Strange2 (Explaining the three puzzles which defy "common sense."

1. Suppose the earth is a perfect sphere and there is a rope tied tightly around it at the equator.

Now add exactly one foot to the rope's length and support it above ground equally around the globe.

How far is the rope above the ground?

Surprisingly, almost two inches! (1.90985...).

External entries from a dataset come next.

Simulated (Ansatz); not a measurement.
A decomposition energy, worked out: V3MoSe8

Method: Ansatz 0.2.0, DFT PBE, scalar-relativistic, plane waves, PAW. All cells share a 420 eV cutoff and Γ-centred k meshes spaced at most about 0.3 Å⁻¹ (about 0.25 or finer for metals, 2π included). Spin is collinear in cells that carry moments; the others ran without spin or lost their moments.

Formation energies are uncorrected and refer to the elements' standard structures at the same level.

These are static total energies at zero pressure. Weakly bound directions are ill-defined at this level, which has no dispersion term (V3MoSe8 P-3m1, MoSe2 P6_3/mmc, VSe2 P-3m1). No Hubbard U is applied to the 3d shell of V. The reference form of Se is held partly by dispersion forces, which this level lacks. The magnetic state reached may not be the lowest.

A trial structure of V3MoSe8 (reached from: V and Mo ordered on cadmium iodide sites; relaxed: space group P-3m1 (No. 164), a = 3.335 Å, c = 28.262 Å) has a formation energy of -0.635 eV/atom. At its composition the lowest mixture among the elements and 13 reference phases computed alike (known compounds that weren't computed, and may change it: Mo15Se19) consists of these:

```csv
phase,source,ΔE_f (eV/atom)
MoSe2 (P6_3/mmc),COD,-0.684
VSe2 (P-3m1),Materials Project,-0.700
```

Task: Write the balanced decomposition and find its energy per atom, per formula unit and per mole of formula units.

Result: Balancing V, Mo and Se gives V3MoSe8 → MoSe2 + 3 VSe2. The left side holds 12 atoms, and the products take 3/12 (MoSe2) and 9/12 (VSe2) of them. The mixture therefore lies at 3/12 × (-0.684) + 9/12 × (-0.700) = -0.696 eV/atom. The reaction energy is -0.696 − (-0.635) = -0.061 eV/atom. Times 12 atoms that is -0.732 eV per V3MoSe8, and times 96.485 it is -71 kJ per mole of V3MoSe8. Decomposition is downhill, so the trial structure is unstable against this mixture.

Let's wrap a rope around a orange, then lenghten it by one foot. How far is the gap?

Again, about two inches!

Try a ping pong ball. Same result!

Strangely believe it! The answer is independent of the size of the sphere

Explanation: Let C = the circumference of the earth.
Then C = the original length of the rope and C+1 the extended length.
Let r be the earth's radius and R be the new radius of the rope after extension.
But C = 2 * pi * r and C+1 = 2 * pi * R
and R = (C + 1) / (2 * pi)
and r = C / (2 * pi)
or: R - r = 1 / (2*pi) = 0.159... (feet) or 12 * 0.159 inches.

2. You are on the TV show, "Let's make a deal."

The host shows you three doors and tells you the there is a million dollars behind one and a single dollar behind the other two.

The doors are marked A, B and C. You choose A.

The host then opens door B which reveals a dollar bill.

He then asks you if you want to stay with your first choice, door A, or switch to door C.

What do you do? Well, the odds of winning the million dollars if you stay with A is 1/3. But the odds of winning if you switch to door C is 2/3!

Strangely believe it.

Here are the possibilities:

Original door selected	A	A	A	B	B	B	C	C	C
Location of $1,000,000	A	B	C	A	B	C	A	B	C
Door opened by the host	B/C	C	B	C	A/C	A	B	A	A/B
Do not switch --------	WIN	LOSE	LOSE	LOSE	WIN	LOSE	LOSE	LOSE	WIN
Switch ----------------	LOSE	WIN	WIN	WIN	LOSE	WIN	WIN	WIN	LOSE

So if you DON'T switch, you will win 3 times and lose 6 times, but if you DO switch, you will win six times and lose three. Surf over here for another explanation.

3. According to the book IMPOSSIBLE,

by Julian Havil, in 2003, a Chinese lady named Ma Li Hua, spent six weeks setting up 303,000 dominos. On August 18, 2003, someone knocked over the first. The 303,000th domino was the last to fall, six minutes later.

Does this speed seem credible? How would you test it (without setting up 303,000 dominos)?